The Million-Pound Mortgage Market in the UK
The market for mortgages above 1 million pounds is a distinct and specialist segment of UK lending. While it represents a relatively small proportion of overall mortgage transactions, it is a well-served market with strong competition among the lenders that operate within it.
Who lends above 1 million pounds?
The main providers in this market include:
- Private banks -- Institutions such as Coutts, C. Hoare and Co, Weatherbys, and Arbuthnot Latham specialise in serving high net worth clients and routinely handle seven-figure mortgages.
- Private banking divisions -- Major banks including HSBC, Barclays, NatWest, and Lloyds operate private banking divisions that cater to affluent clients with bespoke lending products.
- Specialist lenders -- A number of challenger banks and specialist firms focus on the high value market, often offering competitive rates and flexible criteria.
- International banks -- Banks with international operations may be particularly suitable for borrowers with overseas income or assets, as they understand cross-border financial arrangements.
Each type of lender has its own strengths, and the best choice for you will depend on your specific financial circumstances, the nature of your property, and your long-term requirements.
Market trends
The million-pound mortgage market has grown significantly over the past two decades, driven by rising property values, particularly in London and the South East. Even in regional markets, properties above 1 million pounds are increasingly common, and lender competition has increased accordingly. This has resulted in more competitive pricing and greater flexibility in terms for borrowers at this level.
Key Differences From Standard Remortgages
Remortgaging above 1 million pounds differs from a standard remortgage in several important ways. Understanding these differences will help you prepare effectively and avoid common pitfalls.
Bespoke underwriting
Rather than using automated systems and rigid criteria, lenders at this level typically employ manual, bespoke underwriting. An experienced underwriter will review your complete financial picture individually, considering factors that would not be captured by a standard algorithm. This can work in your favour if your income is complex or your circumstances are unusual.
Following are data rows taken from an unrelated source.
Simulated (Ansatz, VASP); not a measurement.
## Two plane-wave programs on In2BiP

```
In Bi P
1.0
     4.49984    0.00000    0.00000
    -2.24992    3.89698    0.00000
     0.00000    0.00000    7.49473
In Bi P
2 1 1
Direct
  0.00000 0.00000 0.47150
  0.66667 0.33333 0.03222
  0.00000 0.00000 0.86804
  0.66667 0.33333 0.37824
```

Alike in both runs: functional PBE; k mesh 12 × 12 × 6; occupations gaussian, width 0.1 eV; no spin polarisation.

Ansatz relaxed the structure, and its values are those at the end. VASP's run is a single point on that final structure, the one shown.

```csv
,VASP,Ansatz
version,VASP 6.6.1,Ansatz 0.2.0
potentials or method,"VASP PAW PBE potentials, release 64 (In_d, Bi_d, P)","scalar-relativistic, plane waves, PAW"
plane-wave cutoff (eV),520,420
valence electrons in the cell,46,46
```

Relationship-based lending
Private banks and specialist lenders often take a relationship-based approach. They are interested in your overall banking relationship, not just the mortgage in isolation. If you hold deposits, investments, or other products with the lender, this can influence the terms they offer and their willingness to accommodate your requirements.
Flexible product structures
At the million-pound level, mortgage products can often be structured to suit your specific needs. This might include interest-only arrangements, offset facilities, flexible drawdown facilities, or currency-linked products for international borrowers. The range of options is typically much broader than what is available in the mainstream market.
Enhanced due diligence
Lenders lending large sums will conduct thorough due diligence on both the borrower and the property. This includes detailed verification of income and assets, source of wealth checks, and comprehensive property assessments. The process is more involved than a standard remortgage but is designed to ensure a suitable outcome for both parties.
Stamp duty and tax considerations
While stamp duty is primarily a concern when purchasing, the tax implications of how you structure a large mortgage can be significant. Capital gains tax, income tax on rental properties, and inheritance tax planning may all be relevant to your remortgage decision. Professional tax advice alongside mortgage advice is strongly recommended at this level.
Income and Affordability at the Million-Pound Level
Proving affordability for a mortgage above 1 million pounds requires careful preparation, particularly if your income structure does not fit neatly into standard categories.
Typical income profiles
Borrowers seeking seven-figure mortgages often have one or more of the following income characteristics:
- High basic salaries with significant bonuses or commissions
- Company director income through a combination of salary and dividends
- Self-employed income from professional practices or businesses
- Investment portfolio income including dividends and capital gains
- Rental income from property portfolios
- Income from multiple jurisdictions
- Trust or family wealth distributions
How lenders assess complex income
Private banks and specialist lenders use a nuanced approach to income assessment. Rather than applying rigid income multiples, they consider your net worth, the sustainability of your income, your track record of earnings, and any assets that could support the borrowing. Some lenders will consider retained profits in a company, particularly if you are the sole or majority shareholder.
Bonus and variable income
Many high earners receive a significant portion of their income through bonuses. Lenders vary in how they treat bonus income. Some will take an average over several years, others may include a percentage of the most recent bonus, and some will discount it entirely. A broker who understands the specific policies of each lender can help you find one that takes the most favourable view of your particular income structure.
Asset-based assessments
Some private banks will assess your ability to service a mortgage based on your total asset position rather than income alone. If you have substantial investment portfolios, savings, or other property, these can effectively underwrite your ability to maintain mortgage payments even if your income were to fluctuate. This approach is particularly valuable for individuals whose wealth significantly exceeds their annual income.